By Gary T. Kubota
WAILUKU » The summit at Haleakala is a step closer to housing a $161 million solar telescope.
The board of the Association of Universities for Research in Astronomy recommended Haleakala yesterday as the site for the Advanced Technology Solar Telescope ahead of 70 other proposed sites around the world. The recommendation goes to the National Science Foundation for further review and potential funding.
"It's a big step," said Rolf-Peter Kudritzki, director of the University of Hawaii's Institute for Astronomy. Institute officials are calling the proposed project "the greatest advance in ground-based solar telescope capabilities since Galileo."
At 4 meters in diameter, the telescope would be "the world's largest and most capable solar telescope," according to scientists.

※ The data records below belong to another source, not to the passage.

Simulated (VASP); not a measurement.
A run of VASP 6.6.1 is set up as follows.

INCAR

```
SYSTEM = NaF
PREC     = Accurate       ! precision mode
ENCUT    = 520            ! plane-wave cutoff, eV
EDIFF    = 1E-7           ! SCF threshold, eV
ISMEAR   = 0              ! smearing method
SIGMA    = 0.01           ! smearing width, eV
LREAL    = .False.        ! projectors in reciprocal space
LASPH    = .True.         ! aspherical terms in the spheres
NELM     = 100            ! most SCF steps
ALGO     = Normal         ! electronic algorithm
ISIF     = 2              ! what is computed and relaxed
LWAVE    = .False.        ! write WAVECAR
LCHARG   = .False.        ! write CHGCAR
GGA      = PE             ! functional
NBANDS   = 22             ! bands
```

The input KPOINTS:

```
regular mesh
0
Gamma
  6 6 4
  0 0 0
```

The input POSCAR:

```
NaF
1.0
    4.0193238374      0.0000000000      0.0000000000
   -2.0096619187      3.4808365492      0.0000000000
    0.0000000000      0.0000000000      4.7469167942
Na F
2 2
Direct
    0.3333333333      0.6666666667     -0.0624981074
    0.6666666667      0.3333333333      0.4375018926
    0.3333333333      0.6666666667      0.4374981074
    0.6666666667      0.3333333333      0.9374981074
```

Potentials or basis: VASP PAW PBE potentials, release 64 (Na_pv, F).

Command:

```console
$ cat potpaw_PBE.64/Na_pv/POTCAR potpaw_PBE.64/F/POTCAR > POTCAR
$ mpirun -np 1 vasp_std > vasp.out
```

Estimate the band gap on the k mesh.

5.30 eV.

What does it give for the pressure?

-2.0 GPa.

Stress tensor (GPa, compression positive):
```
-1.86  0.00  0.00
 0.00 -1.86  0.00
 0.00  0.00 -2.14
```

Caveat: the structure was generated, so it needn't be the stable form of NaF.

Under the proposal, the solar telescope would serve as a solar "magnetometer," capable of measuring solar magnetic fields, with the goal of predicting changes in the sun.
The solar telescope could help to understand solar flares that can affect electrical power distribution, cell phones and satellites, according to the solar telescope project's principal investigator, the National Solar Observatory.
Observatory director Stephen Keil said astronomers have ranked the project "very high" in funding priority.
Keil said solar flares cause an estimated half a billion dollars in damage a year to satellites and communications, and predicting them would enable scientists and technicians to raise shields to protect sensitive equipment.
Haleakala was chosen from a field of 70 competing sites around the world.
The "clean air" at the 10,000-foot summit was cited in the selection process.
Kudritzki said there are two to three sites at the summit that might be selected for the telescope. The process for selecting the site requires an environmental impact statement, including a review of the telescope's effect on the environment and culture.
Native Hawaiian cultural specialist Charles Maxwell Sr., who has been critical of the visual impact of observatories on Haleakala, said those involved in the solar project need to be sensitive to native culture.
He said every effort must be made to minimize its visual impact on Haleakala. Its builders, he said, should attend "sense of place" training.
"It is of utmost importance that this project or any project on Haleakala follow the Hawaiian cultural protocol," he said.